We launched a new course: ESET 181 IT-OT Fundamentals about three years ago. I am the primary course author. I haven’t done a lot of looking, but it could be the only such course in the country.
Industrial Cybersecurity students take the course in their first semester. It is also a required course for ISU’s Electrical Engineering Technology (EET) students. This means that we teach two sections each fall, and one section each spring (EET has a start in the spring and fall).
The first time I offered the course, it was rough. Industrial Cybersecurity students really liked it. But EET students couldn’t see why they needed to learn about computers and networks.
So, we sat down and really worked through the course to make it relevant from day 1. We structured the hands-on elements of the course around a semester long project-based learning (PBL) experience.
I love PBL — especially when the projects are applicable to real life. Because we are in Idaho, we based the project around upgrading the automation system for dehyrated potatoes.
Students read a real news article and a real job posting explaining the needs of a local employer.
The students then learn about the convergence of IT and OT with a variety of hands-on experiences. These include tearing down a computer, designing a SCADA HMI screen, creating a simple temperature control loop with a Raspberry Pi, performing basic switch configuration, and many others. In the end, these aggregate into a final project.
The image below shows the kit students build as they learn about the concepts. Temperature control loop consists of a light bulb, thermocouple, and relay board.
We’ve made several enhancements over the years (and have more to make!), and I am pleased to say we are hitting the mark. Here is some feedback from three of our EET students who just completed the course:
The most important thing I learned from the project was how interconnected OT and networking are. When drawing the network diagram I realized how the two are becoming closer and closer together. I learned that even though I am in an OT role, a good understanding of IT will put me leaps ahead…

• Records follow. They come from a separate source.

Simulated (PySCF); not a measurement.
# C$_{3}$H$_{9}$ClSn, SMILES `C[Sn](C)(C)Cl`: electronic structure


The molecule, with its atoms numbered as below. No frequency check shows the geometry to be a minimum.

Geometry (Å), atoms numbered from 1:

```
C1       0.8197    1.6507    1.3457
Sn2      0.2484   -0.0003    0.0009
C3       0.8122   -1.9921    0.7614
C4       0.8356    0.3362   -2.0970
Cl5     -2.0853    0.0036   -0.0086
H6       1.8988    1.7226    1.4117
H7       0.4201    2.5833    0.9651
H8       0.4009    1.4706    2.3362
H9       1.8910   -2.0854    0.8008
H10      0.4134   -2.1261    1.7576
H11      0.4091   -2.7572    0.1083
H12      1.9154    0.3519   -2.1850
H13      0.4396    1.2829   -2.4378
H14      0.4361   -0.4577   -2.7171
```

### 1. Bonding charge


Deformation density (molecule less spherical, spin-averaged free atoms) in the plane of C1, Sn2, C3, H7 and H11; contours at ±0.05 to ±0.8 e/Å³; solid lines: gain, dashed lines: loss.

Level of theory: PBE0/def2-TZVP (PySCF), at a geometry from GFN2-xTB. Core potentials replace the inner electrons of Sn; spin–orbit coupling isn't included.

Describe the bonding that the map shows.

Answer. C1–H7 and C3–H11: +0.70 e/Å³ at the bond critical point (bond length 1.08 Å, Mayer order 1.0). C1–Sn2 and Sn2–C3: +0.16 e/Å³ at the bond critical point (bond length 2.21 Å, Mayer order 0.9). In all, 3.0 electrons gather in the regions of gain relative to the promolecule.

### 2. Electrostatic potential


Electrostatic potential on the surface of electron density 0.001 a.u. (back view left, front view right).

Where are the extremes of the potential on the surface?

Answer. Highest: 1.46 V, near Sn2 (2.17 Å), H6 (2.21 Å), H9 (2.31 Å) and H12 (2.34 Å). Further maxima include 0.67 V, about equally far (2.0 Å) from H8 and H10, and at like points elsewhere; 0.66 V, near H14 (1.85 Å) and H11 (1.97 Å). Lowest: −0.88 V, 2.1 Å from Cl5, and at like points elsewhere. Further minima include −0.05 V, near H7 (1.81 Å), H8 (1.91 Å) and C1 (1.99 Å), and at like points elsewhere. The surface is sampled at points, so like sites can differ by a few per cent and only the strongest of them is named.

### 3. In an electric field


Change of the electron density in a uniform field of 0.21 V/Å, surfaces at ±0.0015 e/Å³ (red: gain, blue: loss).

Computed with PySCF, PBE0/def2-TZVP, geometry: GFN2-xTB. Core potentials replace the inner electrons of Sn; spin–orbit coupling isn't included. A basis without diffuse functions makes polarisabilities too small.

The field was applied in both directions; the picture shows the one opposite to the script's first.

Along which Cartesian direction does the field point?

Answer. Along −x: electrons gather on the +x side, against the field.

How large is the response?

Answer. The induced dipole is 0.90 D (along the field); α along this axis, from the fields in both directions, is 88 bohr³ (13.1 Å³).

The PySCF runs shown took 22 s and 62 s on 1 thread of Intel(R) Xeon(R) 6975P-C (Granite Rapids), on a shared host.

The most important thing I learned form the project was the importance of a network and why the Purdue model is such a useful tool. When everything is connected and running it has to work in sync or the whole system doesn’t work. The networking is so much more than I thought it was and I do have a more profound respect for it.
The project helped me understand aspects of IT/OT the most. These were the networking of OT devices, setting up networks, and I was so grateful for the many examples of real world situations and scenarios. I can definitely see myself reflecting on this class and the learning activities as I enter and progress through my career.